Child Soldiers focuses on countries with a history of
child warfare, as captured by photographers and writers
from across the globe. The book explores the children’s
time as combatants, as well as their demobilization and
rehabilitation. Included are Tim Hetherington’s photographs
from Liberia; Roger Lemoyne and Cedric Gerbehaye’s work
from the Congo; Ami Vitale’s series on child Maoist recruits
in Nepal; and other work from Burma, Columbia, the Central
African Republic, Sri Lanka, Afghanistan, and Palestine.

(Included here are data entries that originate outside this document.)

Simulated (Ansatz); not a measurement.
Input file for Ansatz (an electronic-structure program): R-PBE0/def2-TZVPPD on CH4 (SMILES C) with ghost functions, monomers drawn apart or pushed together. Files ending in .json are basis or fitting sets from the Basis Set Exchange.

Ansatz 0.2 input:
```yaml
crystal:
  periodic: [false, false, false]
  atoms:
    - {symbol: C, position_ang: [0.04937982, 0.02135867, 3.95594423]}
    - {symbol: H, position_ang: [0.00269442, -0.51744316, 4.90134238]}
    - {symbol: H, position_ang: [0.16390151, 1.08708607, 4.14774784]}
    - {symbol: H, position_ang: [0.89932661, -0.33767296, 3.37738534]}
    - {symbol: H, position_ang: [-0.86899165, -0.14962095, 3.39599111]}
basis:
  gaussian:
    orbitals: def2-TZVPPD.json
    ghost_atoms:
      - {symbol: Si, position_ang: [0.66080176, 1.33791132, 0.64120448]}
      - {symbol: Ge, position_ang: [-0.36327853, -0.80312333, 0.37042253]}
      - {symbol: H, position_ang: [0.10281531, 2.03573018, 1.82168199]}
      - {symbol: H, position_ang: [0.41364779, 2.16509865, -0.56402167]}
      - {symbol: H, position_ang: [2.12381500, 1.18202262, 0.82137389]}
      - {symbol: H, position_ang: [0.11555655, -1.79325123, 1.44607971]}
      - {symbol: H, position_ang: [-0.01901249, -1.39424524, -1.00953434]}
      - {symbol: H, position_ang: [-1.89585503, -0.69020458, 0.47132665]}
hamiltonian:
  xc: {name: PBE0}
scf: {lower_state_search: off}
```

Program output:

Leora Kahn is the founder of Proof: Media for Social Justice,
a nonprofit organization whose mission is to create awareness
of the issues faced by populations in post-conflict societies
and to encourage social change through the use of photography
and education. Kahn has served as the director of photography
at Workman Publishing and Corbis, and is currently at work on
global projects with Amnesty International, Participant Films,
and the United Nations. She recently edited the Lucie Awardwinning
Darfur: Twenty Years of War and Genocide in Sudan
(powerHouse Books, 2007) in collaboration with Amnesty, and
curated an accompanying exhibit that will tour the U.S. this
year with the Holocaust Museum Houston. Kahn is currently
working on an exhibition in Rwanda with Aegis Trust about
Hutu rescuers during the genocide.
Child Soldiers features the work of nine prominent photographers,
who have covered the use of children in combat
around the world. Contributing writers include Jo Becker,
Children’s Rights Advocacy Director for Human Rights Watch,
Jimmie Briggs, journalist and author of Innocents Lost: When
Child Soldiers Go to War (Basic Books, 2005), Senator Dick Durbin of Illinois, Luis Moreno-
Ocampo, International Criminal Court Prosecutor, Emmanuel
Jal, a Sudanese musician and former child soldier, and Michael
Wessels, a professor of psychology at Columbia University.